I've been pretty lucky to have had mostly positive experiences flying.


I've been pretty lucky to have had mostly positive experiences flying. Not to say that there haven't been times where I could smell the unwashed hair of my neighbour, and that one time when I drooled on myself in my sleep while travelling to Europe with the school. But other than that, my flights have mostly gone well. And I don't think anyone saw me drooling.
Seriously though, I usually sit with interesting people. One time, I sat with a young doctor who had travelled the world with her husband. Another time I was seated with a bunch of young men travelling to the Minot Air Base. Once I travelled with a man who claimed to be an Olympic track coach and who gave me life advice that I'll never forget, though I haven't really listened to most of it (and it turns out I should have).
My point is: there are often super cool people on flights and I usually, somehow, get to sit with them. And being that I'm annoying (a journalist-in-training thing) I usually can get them talking.
There are also lots of other people on the plane, and after flying to and from St. Louis over the Thanksgiving weekend, I've noticed that there are always at least four of the same types of people on every single flight.
For example: The Facts Guy. This guy (or woman, this isn't really gender-specific) knows all kinds of garbage that most people will never want to know. And he wants to share it with anyone who will listen and, just as often, with those who aren't listening at all. The Facts Guy will loudly ramble on about the Wright brothers and the Zeppelins well beyond the point when a normally polite person turns away and puts on his or her headphones. The Facts Guy normally has a loud, odd voice, and he wants to impress you. For hours. Non-stop.

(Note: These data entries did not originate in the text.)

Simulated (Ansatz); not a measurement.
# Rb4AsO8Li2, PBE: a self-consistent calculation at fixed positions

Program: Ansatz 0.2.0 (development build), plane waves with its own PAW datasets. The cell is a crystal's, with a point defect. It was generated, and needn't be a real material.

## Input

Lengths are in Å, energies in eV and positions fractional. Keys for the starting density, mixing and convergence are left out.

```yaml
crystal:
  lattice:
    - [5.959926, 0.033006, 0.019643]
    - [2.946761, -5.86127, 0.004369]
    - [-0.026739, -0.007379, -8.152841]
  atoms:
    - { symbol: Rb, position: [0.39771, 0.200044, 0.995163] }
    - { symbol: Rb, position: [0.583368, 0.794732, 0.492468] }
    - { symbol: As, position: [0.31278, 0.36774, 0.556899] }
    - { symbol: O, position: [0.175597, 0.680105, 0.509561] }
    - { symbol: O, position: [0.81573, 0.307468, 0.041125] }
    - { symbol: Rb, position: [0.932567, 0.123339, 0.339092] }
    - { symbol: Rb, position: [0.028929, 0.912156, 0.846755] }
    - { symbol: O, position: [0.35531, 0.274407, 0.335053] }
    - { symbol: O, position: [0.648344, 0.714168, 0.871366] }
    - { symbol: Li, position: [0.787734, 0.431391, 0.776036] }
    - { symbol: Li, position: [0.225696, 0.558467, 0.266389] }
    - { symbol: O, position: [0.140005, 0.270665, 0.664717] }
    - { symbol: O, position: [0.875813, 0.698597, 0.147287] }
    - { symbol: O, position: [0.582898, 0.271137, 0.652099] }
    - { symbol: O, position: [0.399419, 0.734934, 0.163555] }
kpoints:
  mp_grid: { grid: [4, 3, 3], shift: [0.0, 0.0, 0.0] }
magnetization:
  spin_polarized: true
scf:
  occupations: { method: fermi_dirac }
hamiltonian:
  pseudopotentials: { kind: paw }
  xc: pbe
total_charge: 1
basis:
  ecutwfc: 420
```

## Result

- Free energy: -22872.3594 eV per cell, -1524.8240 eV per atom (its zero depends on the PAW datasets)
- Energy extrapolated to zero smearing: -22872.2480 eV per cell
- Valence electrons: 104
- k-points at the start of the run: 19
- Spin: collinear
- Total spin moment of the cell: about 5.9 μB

There's also The Canadian. If you've ever been on an American flight, you might know what I'm talking about. The Canadian is the woman wearing the earrings with beavers on them (not exaggerating). She isn't loud and demanding, and she will apologize if she accidentally bumps into you with her appropriately-sized carry-on luggage, even though it was not her fault. I always instinctively like the Canadian, and secretly covet her earrings.
Another gem: The Baby's Mother. There is a baby on every flight and the mother spends the entire trip freaking out in fear that her offspring might start squawking and draw the stink-eye from every person on-board. She sees the sighs and eye-rolls from those seated next to her and is on constant alert. She notices that the smile of the man in front of her fades a bit after he passes back the soother the baby chucked for the ninth time. The Baby's Mother knows that if anyone gets a whiff of a questionable scent, the blame falls on her and her child. So she spends the entire two-hour flight sniffing, playing, juggling and feeding her baby like it's an offensive time-bomb set to go off at any second.
My personal favourite is The Person Who Hates Babies and she's always sitting in close proximity of a child. I once witnessed The Person Who Hates Babies surrounded by three infants, two of whom screamed/stunk the entire flight. That unfortunate girl shrunk low into her seat, watched Will Ferrell movies on her iMac, and sent the aforementioned stink-eye in all directions. Hilarious.
To conclude, flying is awesome. Except for taking off, landing and being in the air. But the socializing aspect is great. Plus all the labelling people into neat, little categories is fun. Or maybe that's just me?
Tonaya hopes you all noticed that she worked her column's title into the end of this week's edition. She's been trying to do that for ages. Kind of cheesy? Let her know by e-mailing her at tonaya.marr@gmail.com. You can also follow her @tellemarr on Twitter, where she has been known to say nothing of importance.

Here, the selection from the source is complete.